Cambridge House International resource conference attendees hoping for a feel-good discussion on the exploration industry's future at the upcoming event, particularly as it relates to Vancouver's floundering junior mining sector, will likely be disappointed.
Prominent analyst and Sprott Global Resource Investments chairman Rick Rule, the moderator of a high-profile exploration panel at the conference, has a simple message: the juniors are dying and many of them should be left to do so.
"People don't want anything in the sector right now, which I think is wonderful. We had a whole bunch of companies created in the 2003 to 2010 timeframe by management teams that were butchers, bakers and candlestick makers," Rule told Business in Vancouver.
"We thank them and excuse those people. The sooner the negative dregs go away, the sooner they're not competing with real companies for capital, the sooner some real value can be created."
Although Vancouver has had its share of exploration success, Rule said many local companies forgot what real value is: advanced exploration efforts that producing companies can acquire and develop.
Too many, however, were simply focused on the story of an asset, fed by an avalanche of press releases about failed deposits with one or two drill holes that had no practical hope of succeeding.
"Canadians need to re-learn what I call 'the direct drive' method of value creation," said Rule.
"That is turning rocks into real money, not turning rocks into paper."
Recent research published by analyst John Kaiser, another scheduled participant on the Cambridge House exploration panel, reinforces Rule's sentiments.

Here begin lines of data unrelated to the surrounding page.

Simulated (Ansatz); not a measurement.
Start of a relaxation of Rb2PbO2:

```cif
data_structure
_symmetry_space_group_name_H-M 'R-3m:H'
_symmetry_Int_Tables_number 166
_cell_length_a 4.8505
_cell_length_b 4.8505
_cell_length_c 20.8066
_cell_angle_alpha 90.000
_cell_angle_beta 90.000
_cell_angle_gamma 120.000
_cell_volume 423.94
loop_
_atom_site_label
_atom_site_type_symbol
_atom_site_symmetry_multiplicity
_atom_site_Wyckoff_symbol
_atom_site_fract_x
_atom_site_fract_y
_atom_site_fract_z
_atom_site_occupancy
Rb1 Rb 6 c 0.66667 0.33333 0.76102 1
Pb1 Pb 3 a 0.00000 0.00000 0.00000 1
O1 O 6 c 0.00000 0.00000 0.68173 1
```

Of the 1,408 TSX-Venture listed companies that Kaiser tracks – the majority of which are resource firms – about 67% are trading below $0.10. Nearly 44% of those companies have negative working capital and collectively owe $925 million.
Based on the last available year-end filings, the cash overhead of the B.C.-based, venture-listed companies that Kaiser follows is almost $1.59 billion.
"There is insufficient fuel in the tanks of all of these companies to overcome the statistical odds of making a major discovery," said Kaiser. "These are zombie companies; they have no future. No one wants to give them real money to pay creditors because there has been no value. The money was spent on exploration plays that didn't turn out. The system has become polluted with amateurs chasing lifestyle."
The struggles of the junior market aren't confined to its bottom feeders. According to a PwC report published last November, the market capitalization of the top 100 mining companies listed on the venture exchange dropped to $6.5 billion in 2013 from $11.7 billion in 2012.
But Rule said that one positive sign in the market has been the emergence of some large private equity investors.
This month, Sprott announced three large deals: one with China's Zijin Mining Group for $100 million and one each with the National Pension Service of Korea and the Korea Electric Power Corp. for $375 million apiece.
Sprott will co-manage the funds in each agreement.
Rule said private equity has an advantage in today's resource investment climate because private equity has the patience to wait and make "real money on real assets, rather than chase the stories."
The January 19 to 20 Cambridge House International Vancouver Resource Investment Conference is scheduled for the Vancouver Convention Centre West.
The January 27 to 30 Association for Mineral Exploration of British Columbia's annual Mineral Exploration Roundup conference is set to be held at the Westin Bayshore.